The report shows that the Department does not know precisely how many accounts were opened and incentives claimed without the knowledge of the account holders. The DfES is seeking to determine the extent of this problem through detailed investigations and learner surveys. As at 1 August 2002, about 700 providers (out of a total of almost 9,000) were being checked. 133 of these, who had been paid a total of about £67 million, are being investigated by the Department’s Special Investigations Unit; 98 of the 133 had been referred to the police. Because of the volume and complexity of the police investigations, it may be two years before the full cost of fraud and abuse will be known.

The ILA scheme, introduced in September 2000, attracted much more interest than the Department expected, with some 2.6 million accounts being opened and expenditure amounting to some £273 million (against a budget of £199 million). About 65 per cent of all learning was IT-related. Half of the learning booked (for which data is available) was entry level training or level 1 qualifications. ILAs were a universal scheme to support lifelong learning for all. Some nine per cent of learners were young people with no qualifications, but many had A-levels or equivalent and a quarter were graduates.

The NAO point out that the Department was under pressure to agree the contract with Capita quickly. Instead of a risk-sharing partnership, the relationship the Department built with Capita was more like that with a contractor and most of the risks, in effect, remained with the Department. The Department excluded Capita from membership of the Project Board because its presence would restrict open discussions of policy. In the NAO’s view, this was a major factor that resulted in Capita having to act as a contractor bound by the terms and conditions of the contract, executing decisions made by the Department, rather than working together to develop and operate the scheme as it would have preferred to do.

The Department also decided against introducing a quality assurance system and expected instead that market forces would ensure that new providers would replace inefficient ones. This meant that the responsibility for identifying the most appropriate and good quality learning fell on learners, some of whom are amongst those least able to compare and contrast options and determine what learning would suit them best.

The NAO further concludes that the operation of the scheme was not monitored properly – with over a quarter of the learners registered as having started training not doing any. There was no requirement on Capita to make spot checks on the eligibility of learning or to carry out basic validity checks to ensure the bona fides of account holders. And, because there was no exception reporting, the Department was unaware that some 13 providers had registered over 10,000 accounts and 20 claimed payments of more than £1.5 million.
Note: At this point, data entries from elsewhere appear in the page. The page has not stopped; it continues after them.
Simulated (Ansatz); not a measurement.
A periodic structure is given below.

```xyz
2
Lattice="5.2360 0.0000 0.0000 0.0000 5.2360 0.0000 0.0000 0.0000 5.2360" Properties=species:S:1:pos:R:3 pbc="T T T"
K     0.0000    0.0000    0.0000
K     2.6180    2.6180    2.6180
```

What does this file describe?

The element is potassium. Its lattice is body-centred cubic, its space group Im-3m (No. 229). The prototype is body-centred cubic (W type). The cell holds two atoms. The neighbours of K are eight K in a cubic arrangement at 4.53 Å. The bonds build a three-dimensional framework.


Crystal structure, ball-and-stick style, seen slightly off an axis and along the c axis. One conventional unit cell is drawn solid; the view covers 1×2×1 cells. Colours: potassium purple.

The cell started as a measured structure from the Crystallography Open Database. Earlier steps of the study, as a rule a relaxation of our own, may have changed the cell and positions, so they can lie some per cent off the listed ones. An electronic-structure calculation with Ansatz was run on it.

The Government is committed to introducing a successor scheme as soon as possible. The intention is to make the scheme attractive to learners but with better expenditure controls and less potential for abuse. The Department has agreed, in principle, to work with Capita to develop the scheme. A decision on whether the company will be involved in operating the scheme has not yet been made and negotiations are continuing.

Sir John Bourn said today: "In some respects, this was a very good and innovative scheme: it was popular and encouraged many people to acquire or update much needed skills. But the speed with which the Department implemented the scheme resulted in corners being cut. Poor planning and risk management by the Department led to weaknesses in the system which made fraudulent activities possible. And the Department did not keep their eye on the quality of the learning and on the indications that a few unscrupulous providers were taking advantage of the inadequate security arrangements. I look to the Department to take account of these lessons when devising and implementing the new scheme."